Monday, February 19, 2018

A Film Johnnie (USA, 1914)

Even for those who are not fond of silents, this film is full of historic value. By showing a sort of “film inside the film”, we can have a rare insight about what it was like to go to the cinema in the 1910s. We can also have an insight on the backstage of Keystone studios, as well as its working practices. 
Furthermore, Chaplin was at the very beginning of his career in films. We can see the evolution of the Little Tramp, who was originally a rough, impolite troublemaker, at first without the pathos that would soon make Chaplin famous worldwide. 
It is also possible to make comparisons between the plot of his film and the very beginning of Chaplin cinematic career, with him trying to be accepted in his new work and having a difficult attitude with his peers at the same time. There are stories of Chaplin having refused to be directed by Mabel Normand and clashed with other directors of Keystone studios. 
The Little Tramp goes to the cinema and falls in love with the girl in the picture of the publicity material outside the cinema. Of course that the girl turned out to be Mabel Normand and the film was produced by the Keystone studios. A noteworthy observation is that, even though it was Mabel Normand`s picture outside the cinema, the character turned out being played by another actress Peggy Pearce. 
There`s a rumor that Mabel Normand did not act in this comedy because Chaplin had previously clashed with Normand while making another film and she simply refused to work with him again. And that made the studio replace Normand by Pearce. 
Chaplin enters the cinema and ends up causing chaos with other moviegoers. He was not only impolite with other people, but also very naïve in taking what he saw on screen as if it was real. His love for the Keystone Girl only grows bigger. 
After a fight at the cinema and being kicked out by the audience, the Little Tramp ends up on the doorstep of Keystone studios. The reasons for it aren`t clear. Was he looking for his sweetheart? Looking for a job? Begging for money/food? We cannot say for sure. When the “Keystone players arrive at the studio”, as one of intertitles says, modern-day audiences can see some of the biggest stars of the studio of the day, including Roscoe “Fatty” Arbuckle, who in real life played an influence on how the Little Tramp character would be built up and was already an established comedy actor when Chaplin started working at Keystone studios in 1914. 

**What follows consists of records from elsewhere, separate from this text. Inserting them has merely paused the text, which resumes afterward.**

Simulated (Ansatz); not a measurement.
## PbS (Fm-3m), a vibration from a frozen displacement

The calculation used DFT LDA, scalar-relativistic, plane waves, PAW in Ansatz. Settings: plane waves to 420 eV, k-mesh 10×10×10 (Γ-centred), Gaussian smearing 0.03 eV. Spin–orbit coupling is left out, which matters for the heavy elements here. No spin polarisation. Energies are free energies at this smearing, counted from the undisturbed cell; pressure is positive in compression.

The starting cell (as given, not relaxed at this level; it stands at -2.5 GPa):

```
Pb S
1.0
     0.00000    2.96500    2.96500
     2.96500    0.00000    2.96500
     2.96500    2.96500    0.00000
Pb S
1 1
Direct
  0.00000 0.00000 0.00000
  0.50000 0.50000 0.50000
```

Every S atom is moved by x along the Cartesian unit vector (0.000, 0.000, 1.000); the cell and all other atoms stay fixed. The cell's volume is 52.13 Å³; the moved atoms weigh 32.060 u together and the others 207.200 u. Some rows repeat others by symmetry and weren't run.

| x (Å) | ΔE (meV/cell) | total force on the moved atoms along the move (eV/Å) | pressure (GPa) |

The Little Tramp finally got to enter the studio, but he created a huge chaos. Then, there was a fire and the actors and studio crew ran to the scenery in order to get some “atmosphere” for the film. In the first years of Keystone studios (which had been founded in 1912), it was a usual that films were made on the spot of real-life events.
This short film does provide a rare and accurate insight about entertainment early XX century, both under the perspective of young Hollywood industry and of audience and how they related to films. Highly recommended for those interested to know about the evolution of cinema in a fast and practical way.